This question has come up a lot lately, but The Economist gave it a new twist: Why do economists, who should know better, spend valuable time blogging for free?

Norm Geras has the best, most succinct answers:***

The question can be generalized to most of the rest of us. Why does anyone? Some of the answers provided by this piece: a place in the intellectual influence game; the sharpening of ideas; an extension of educational activity; having a voice. Of course, one can also question the question. People do a lot of stuff they don’t get paid for.

Indeed, as someone we all know would say.

————-

***My own, insufferably pompous answer (now edited to fix a typo), which I posted over at Jeff Jarvis’s place, is/was:

An open letter to “Someone We’d Know”:

We are longtime thinkers and readers and writers who went to the same schools as MSMers (No insult intended. Some of my best friends are MSMers.) but decided to pursue careers and professions other than journalism. We make our living doing other things, but we continue to read and to be engaged by the dynamic world around us and by the world of ideas. We like to read. We like to write. We like to make fun of what we observe in public life, like in MST3K. We like to debate. We understand rhetoric. We know how to check facts and sources.

It’s not journalism, though–few of us are out there bearing witness or interviewing people or acquiring other primary-source material (although with the advent of podcasting and various blogging consortia, that may be changing).

It’s…I dunno. Maybe blogging is “opinion reporting.”

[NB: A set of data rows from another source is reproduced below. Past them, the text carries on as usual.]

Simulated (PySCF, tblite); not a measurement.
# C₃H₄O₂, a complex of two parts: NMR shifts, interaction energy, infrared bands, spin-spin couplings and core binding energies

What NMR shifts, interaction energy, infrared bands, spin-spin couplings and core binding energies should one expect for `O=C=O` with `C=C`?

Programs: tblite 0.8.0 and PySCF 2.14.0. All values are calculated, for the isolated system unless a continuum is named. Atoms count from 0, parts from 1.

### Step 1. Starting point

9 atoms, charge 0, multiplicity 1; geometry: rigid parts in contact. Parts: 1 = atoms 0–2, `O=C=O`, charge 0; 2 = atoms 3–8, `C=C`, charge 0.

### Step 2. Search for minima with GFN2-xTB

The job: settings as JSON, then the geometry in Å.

We’re different from journalists, because we seek to mix it up with our readers. We’re looking for conversation and debate. We want to be involved in the intellectual/cultural life of our country (such as it is). Some of us are tired of shouting back at the talking heads on TV and NPR and at editorial writers and columnists. We have areas of expertise and opinions, too.

The blogosphere is where thinking people go to debate the politics of the day, the ideas of public intellectuals, and the opinions of paid opinion writers. It’s where the national conversation is taking place. Be there or be square.